<transport clusterName = "MyCluster" machineId = "LinuxServer01" rackId = "Rack01" siteId = "US-WestCoast" />
The motivations behind this feature is to ensure when using distribution, backups are not picked to reside on the same physical server, rack or data centre. For obvious reasons it doesn't work with total replication.
Server hinting was added in Infinspan 4.2.0 "Ursus". You'll need this release or later in order to use it.
The hints are configured at transport level:
<transport clusterName = "MyCluster" machineId = "LinuxServer01" rackId = "Rack01" siteId = "US-WestCoast" />
machineId - this is probably the most useful, to disambiguate between multiple JVM instances on the same node, or even multiple virtual hosts on the same physical host.

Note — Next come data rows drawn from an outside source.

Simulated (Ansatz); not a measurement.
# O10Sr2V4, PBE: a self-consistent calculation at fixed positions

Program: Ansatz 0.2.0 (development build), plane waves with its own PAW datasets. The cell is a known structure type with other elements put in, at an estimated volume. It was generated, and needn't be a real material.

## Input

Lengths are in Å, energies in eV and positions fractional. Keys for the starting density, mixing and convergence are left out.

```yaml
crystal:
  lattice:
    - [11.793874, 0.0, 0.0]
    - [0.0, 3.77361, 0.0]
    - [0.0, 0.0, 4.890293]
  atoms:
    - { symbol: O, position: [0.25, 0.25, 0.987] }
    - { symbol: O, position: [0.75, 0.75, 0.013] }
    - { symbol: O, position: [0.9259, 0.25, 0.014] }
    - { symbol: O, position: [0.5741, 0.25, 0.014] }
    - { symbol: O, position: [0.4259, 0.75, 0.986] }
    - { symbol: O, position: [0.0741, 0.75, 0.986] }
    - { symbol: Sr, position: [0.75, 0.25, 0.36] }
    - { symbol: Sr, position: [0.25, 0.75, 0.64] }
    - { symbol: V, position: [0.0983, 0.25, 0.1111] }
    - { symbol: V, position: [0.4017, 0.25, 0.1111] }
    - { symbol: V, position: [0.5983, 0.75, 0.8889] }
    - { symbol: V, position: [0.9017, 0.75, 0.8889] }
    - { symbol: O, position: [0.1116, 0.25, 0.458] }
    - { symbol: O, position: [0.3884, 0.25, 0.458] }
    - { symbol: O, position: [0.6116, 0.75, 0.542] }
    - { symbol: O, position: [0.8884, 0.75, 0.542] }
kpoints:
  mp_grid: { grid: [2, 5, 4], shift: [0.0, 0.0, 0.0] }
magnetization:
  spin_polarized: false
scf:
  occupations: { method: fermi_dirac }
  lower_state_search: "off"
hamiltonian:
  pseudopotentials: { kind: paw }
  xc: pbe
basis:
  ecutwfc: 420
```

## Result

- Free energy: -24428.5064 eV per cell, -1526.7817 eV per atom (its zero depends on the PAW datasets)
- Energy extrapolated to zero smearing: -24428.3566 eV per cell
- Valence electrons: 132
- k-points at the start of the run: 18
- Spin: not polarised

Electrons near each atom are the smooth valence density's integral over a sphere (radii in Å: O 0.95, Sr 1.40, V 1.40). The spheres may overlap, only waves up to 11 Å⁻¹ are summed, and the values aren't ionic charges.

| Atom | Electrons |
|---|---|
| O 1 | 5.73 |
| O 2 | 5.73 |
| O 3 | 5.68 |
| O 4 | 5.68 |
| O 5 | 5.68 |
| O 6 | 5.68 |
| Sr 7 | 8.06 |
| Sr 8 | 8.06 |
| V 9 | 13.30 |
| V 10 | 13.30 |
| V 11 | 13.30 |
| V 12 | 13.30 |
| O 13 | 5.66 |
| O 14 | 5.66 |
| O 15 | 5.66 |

rackId - in larger clusters with nodes occupying more than a single rack, this setting would help prevent backups being stored on the same rack.
siteId - to differentiate between nodes in different data centres replicating to each other. All of the above are optional, and if not provided, the distribution algorithms provide no guarantees that backups will not be stored in instances on the same host/rack/site.
This is an advanced topic, useful e.g. if you need to change distribution behaviour.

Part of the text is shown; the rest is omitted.